Governments’ failures led to emerging market crises: Nobel winner
Economic crises in emerging markets have been caused by governments’ neglect to control the inflow of foreign capital, Nobel prize-winning economist Paul Krugman said Friday.
He said the 1997 Asian financial crisis and a more recent one in Eastern Europe had similar roots.
“In both cases large inflows of capital took place, large-scale borrowing in foreign currency, and the governments basically stood aside while that happened,” he told reporters in Hanoi while on an Asian tour.
“They were complacent.”
And regarding Vietnam, he said: “I think that the point is to be cautious about opening yourself up to foreign capital, to be very cautious.”
He said the warning for Vietnam, which has been actively courting foreign investment, is that, “If your country becomes fashionable with international investors, that’s a time to get really worried.”

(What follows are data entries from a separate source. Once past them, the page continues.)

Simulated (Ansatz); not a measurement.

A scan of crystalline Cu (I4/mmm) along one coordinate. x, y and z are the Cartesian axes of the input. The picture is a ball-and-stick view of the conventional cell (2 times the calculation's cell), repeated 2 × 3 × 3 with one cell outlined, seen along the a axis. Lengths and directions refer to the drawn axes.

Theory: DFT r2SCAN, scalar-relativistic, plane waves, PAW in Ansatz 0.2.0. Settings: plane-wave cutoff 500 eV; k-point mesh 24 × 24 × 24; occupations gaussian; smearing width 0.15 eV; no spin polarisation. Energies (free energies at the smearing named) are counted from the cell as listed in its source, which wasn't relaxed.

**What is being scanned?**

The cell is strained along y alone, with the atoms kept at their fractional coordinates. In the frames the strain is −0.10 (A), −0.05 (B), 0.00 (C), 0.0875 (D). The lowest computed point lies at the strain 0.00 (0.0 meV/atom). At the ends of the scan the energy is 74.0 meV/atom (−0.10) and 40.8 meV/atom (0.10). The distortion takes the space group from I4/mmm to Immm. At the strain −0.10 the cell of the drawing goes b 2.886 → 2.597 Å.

Economies in Central and Eastern Europe have been ravaged since late 2007, largely because many of the countries had relied heavily on foreign capital or high commodity prices.
During the 1997-1998 Asian financial crisis Indonesia, Thailand and South Korea had to borrow heavily from the International Monetary Fund to boost their finances as investors sold their currencies.
“Most of the developing countries that have gotten into severe trouble have gotten there through neglect rather than through active policy,” Krugman said after meeting Vietnamese officials.